Welcome back to our comparative study on “Reigns,” brought to us by Nerial in 2016, and “Long Live the Queen,” brought to us by Hanako games in 2012. Both games cover a narrative and less combat driven approach to ruling a kingdom, and both are indie games you may not have heard of. We covered “Long Live the Queen,” a visual novel RPG where you help a princess escape brutal death using stat driven mechanics, last week.
“Reigns” is an addictive little game that leads the player to slaughter countless innocents without even blinking an eye, and its on the app store. “Reigns” is lacking in depth and world building compared to “Long Live the Queen’s,” but its user interface (UI) is as beautifully minimalistic as the art style. Your dating carpal tunnel will be maxed to the limit since the interface is like tinder for tyrants, which works well to condition players for quick playthroughs that feel more interactive than “Long Live the Queen’s” visual novel fast forwarding.
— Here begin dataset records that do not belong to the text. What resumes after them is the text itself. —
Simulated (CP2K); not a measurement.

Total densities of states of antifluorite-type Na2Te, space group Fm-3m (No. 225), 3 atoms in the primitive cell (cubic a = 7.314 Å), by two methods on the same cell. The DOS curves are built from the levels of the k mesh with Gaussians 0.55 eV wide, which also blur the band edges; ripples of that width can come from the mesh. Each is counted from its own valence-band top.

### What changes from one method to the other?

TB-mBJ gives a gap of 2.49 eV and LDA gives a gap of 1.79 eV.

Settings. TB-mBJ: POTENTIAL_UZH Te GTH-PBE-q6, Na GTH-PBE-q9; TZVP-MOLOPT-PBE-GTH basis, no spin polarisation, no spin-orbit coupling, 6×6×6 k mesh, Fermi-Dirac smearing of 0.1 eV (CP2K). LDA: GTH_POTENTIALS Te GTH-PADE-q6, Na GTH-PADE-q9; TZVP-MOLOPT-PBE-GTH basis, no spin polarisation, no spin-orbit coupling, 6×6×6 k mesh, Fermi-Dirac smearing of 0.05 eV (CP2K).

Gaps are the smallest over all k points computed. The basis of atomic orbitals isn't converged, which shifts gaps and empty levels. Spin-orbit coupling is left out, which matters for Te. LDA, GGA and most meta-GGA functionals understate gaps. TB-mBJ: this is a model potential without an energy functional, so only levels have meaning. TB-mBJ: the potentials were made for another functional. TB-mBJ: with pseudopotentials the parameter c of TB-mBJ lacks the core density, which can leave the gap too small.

Unlike “Long Live the Queen’s” bewildering flow chart of statistics there are only four stats you need to keep track of in “Reigns,” which filled me with an overwhelming sense of relief, but also filled me with dread at the acts of atrocity I was committing in service to these four icons at the top of the screen, a sort of milgram experiment.
The milgram experiment was a series of studies done on the nature of obedience at Yale University, the subjects were tested on their willingness to her hurt another participant based on the proximity of the authority figure, in the form of the scientists directing the experiment, and the proximity of the subject to be punished, who was actually an actor pretending to be hurt. If the authority figure was in the room the subject was more likely to follow through and hurt the actor, even to the point of killing him. That’s this game in a nutshell.
The player is pushed to atrocities for the sake of stats (money, religion, people or soldiers), but life in this game is held in such little regard that’s it hard to consider death a stake at all. Rules are established very quickly your first two minute play through. I was too busy looking at one icon obsessively until it was too late to stop a capitalistic oligarchy from taking over and killing me. Again. And again. It’s quickly established that a stats must remain balanced.
The weakest part of the game is how the stat changes are indicated to the player. The four icons you watch rise and fall only have beige colored dots above them indicating a decrease or increase of that statistic based on the context of the card. The problem with this is that not all of these cards are contextually informative enough. You’re left there with the same beige balls, dangling above the icons, taunting you. It’s a great way to try and get the player to pay attention, but is the blood curdling irritation worth it? I’ve had so many deaths happen because of how oddly uninformative they are. It’s just as irritating as “Long Live the Queen’s” unexpected deadly stat checks.
Both games have the “one more level” syndrome, and I suggest both could benefit from a more humane design with proper exit and resting points, people rarely have time to waste these days, and in just trying “Reigns” one could lose a good two to three hours without even noticing. So while “Long Live the Queen’s” approach was to taunt the player into trying one more time, “Reigns’” timeline moves on after the death of its current ruler without a care.
The game utilizes the constant replaying going on in a way that “Long Live the Queen” did not. The player being more informed than Elodie is a ludo narrative, a dissonant core mechanic which could have been utilized. “Reigns’” inevitable slew of playthroughs become part of a plot you uncover with time, after about seven hours I was still nowhere close to discovering the truth.
Every 666 years the devil shows up to terrify you by changing your precious stats and have a chat with you over tea; he usually puts things back to normal when he leaves, like a considerate, punctual houseguest with cosmic power, or a new mother-in-law. Considering how long it takes to finish the real story of this game and the replay value is worth the asking price of $3.
Both “Long Live the Queen” and “Reign” approach the noncombat oriented act of ruling in different ways, but the experiences are different enough that I would consider them both worthy part of any game library.